Every day, parents and students face the challenges of navigating the American school system. More than one parent has scratched her head and wondered if there might not be a better way.
While homeschooling is a fairly well-known alternative, unschooling is a trend that is gaining ground.
Unschooling has been around since the 1970s, brought into vogue by educator John Holt, who advocated its practice instead of public schooling. However, even after four decades, unschooling remains virtually unknown.
“Unschooling means learning what one wants, when one wants, in the way one wants, for one’s own reasons," states Mary Griffith, author of “The Unschooling Handbook."
The major difference between unschooling and homeschooling is the approach to learning. In a homeschooling environment, parents act like teachers in the classroom. Guided by state and national standards, they plan lessons, assign homework, and grade assignments.
An unschooler’s day is whatever the student wants it to be.
“Choice and control reside with the learner," Griffith explains.
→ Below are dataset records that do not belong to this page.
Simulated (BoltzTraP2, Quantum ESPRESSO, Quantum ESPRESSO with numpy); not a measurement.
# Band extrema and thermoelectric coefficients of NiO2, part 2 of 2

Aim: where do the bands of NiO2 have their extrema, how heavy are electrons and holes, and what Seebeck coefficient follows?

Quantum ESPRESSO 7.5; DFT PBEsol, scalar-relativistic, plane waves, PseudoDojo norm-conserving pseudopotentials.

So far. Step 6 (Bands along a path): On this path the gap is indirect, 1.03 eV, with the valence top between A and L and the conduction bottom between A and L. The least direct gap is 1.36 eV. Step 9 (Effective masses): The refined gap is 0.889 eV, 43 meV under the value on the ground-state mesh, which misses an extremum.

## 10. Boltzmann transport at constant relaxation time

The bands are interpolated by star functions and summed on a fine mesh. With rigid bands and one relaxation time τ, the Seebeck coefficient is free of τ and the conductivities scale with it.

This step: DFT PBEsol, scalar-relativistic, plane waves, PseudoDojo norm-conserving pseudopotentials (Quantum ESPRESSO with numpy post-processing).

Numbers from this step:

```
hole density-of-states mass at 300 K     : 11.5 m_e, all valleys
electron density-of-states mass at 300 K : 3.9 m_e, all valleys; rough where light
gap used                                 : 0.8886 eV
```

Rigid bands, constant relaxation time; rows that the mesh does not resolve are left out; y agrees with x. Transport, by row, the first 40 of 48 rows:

Unschooling operates with the faith that children are naturally curious and will follow their interests in their own way. Free from the controls and burdens of traditional education, unschoolers take cues from their passions and learn as needed.
While this may sound too good to be true, multiple studies show that there is more than fancy behind this non-traditional approach. Peter Gray, a psychology professor at Boston College, states that traditional schools create an “abnormal environment."
“What you see a child doing until the age of 4 — that is unschooling! Look at what that child has learned. There is no reason to believe that this ability to make mental connections, to ask questions, would disappear by the age of 5 and 6," Mr. Gray told The New York Times.
A study from the University of Colorado supports his hypothesis. Researchers investigated the effect that less-structured activities had on children’s self-directed executive functioning, or the cognitive processes involved in goal-oriented behavior. The study concluded that the more time children engaged in free-play, the better their self-directed executive functioning skills.
Parents considering unschooling sometimes assume that their children will not be well-prepared for college. They worry that if their child has no experience in a classroom setting, it will be difficult for her to excel in the most traditional academic setting of them all.
As it turns out, unschoolers have no trouble getting into those hallowed university halls. Recent research reveals that of 232 families who unschooled their children, 83 percent of children transitioned into college. Half of those students completed a bachelor’s degree or higher (or were currently enrolled).
It is a noted trend that unschoolers tend to gravitate toward more artistic pursuits. Perhaps this is an inherent component of the ability to pick your own learning course. After all, how many of us, left to our own devices, choose to do math problems?
On the other hand, not all unschoolers end up as musicians, writers, and painters. Half of men and 20 percent of women who were unschooled enter fields that require substantial backgrounds in science, technology, or math.
Unschooling presents a unique approach to education, and it isn’t for everybody. Only one percent of American children are currently unschooled. For parents looking for alternative options to the traditional school system, consider what form you want your child’s education to take. If you feel more confident with structure, homework, grades, tests, and other more conventional methods, then homeschooling is likely a better option.
If you are confident that your child can direct her learning (with you as a guiding hand), then unschooling may be the option you’re looking for.